I read your article on percentile billing with the greatest of interest. One of my tasks these days is to negotiate the purchase of Internet transit services. We also track bills and validate the measurements with our engineering group and control payment through accounting. Most of our bandwidth is purchase on a 95th percentile basis, but in some other cases, we purchase fixed capacity connections (which provides guaranteed revenue to the supplier, but the unit costs are lower, since there is no risk).

Of course, some sales people try to explain 95th percentile billing as meaning that there is a 5% discount built-in. I have to draw graphs to explain to them that if my traffic pattern is flat I may be getting 0% "discount", whereas if my patterns are steep, I may be getting much better than a 5% discount with respect to peak-billing.

Please explain what you mean by "I think that they would all be better off charging for the amount of bandwidth consumed...". Are you advocating :

(a) billing on the basis of total volume transferred (bytes) as opposed to throughput (bits per second),
(b) billing on throughput but on another basis than percentile (peak or average), or
(c) fixed bandwidth (the customer gets a good deal on the pipe, no measurement is made, and it is assumed he is fully using it)

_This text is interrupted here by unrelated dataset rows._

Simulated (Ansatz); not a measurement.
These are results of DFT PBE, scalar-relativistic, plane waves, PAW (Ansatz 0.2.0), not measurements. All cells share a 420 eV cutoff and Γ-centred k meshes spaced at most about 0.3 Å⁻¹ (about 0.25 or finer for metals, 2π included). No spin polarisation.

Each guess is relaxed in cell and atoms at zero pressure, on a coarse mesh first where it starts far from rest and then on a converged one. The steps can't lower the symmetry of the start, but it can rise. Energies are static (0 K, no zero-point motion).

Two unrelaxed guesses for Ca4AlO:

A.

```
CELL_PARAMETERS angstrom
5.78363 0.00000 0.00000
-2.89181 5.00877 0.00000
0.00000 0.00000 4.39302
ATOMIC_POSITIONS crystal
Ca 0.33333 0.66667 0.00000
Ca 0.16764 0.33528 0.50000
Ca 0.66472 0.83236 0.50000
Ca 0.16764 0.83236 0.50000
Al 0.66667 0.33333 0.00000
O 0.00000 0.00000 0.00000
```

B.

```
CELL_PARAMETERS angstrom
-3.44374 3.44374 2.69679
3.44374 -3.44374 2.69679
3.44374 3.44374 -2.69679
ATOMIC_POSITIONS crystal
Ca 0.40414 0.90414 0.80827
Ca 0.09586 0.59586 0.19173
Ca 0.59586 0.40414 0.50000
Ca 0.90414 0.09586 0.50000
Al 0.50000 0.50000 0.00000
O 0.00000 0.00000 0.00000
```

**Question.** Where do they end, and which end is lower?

In cases a) and b), measurements still need to be made, but case a) does not address the demand on the network.

Case b) (peak) addresses demand, but I would think 95th percentile a less cruel approach than peak-billing. Average-billing still does not fully address the demand on the network.

Case c) does not measure demand, but still manages to force the user to try to optimize his demand pattern.

Somehow, the user has to pay for demand (as opposed to volume), because that is what drives network capacity and cost. On the other hand, the delta between peak and 95th percentile is not too critical as statistical multiplexing between multiple users using the same pipe provides some flexibility, and if worse comes to worse, a few packets may be lost, but most applications can live with some packet loss.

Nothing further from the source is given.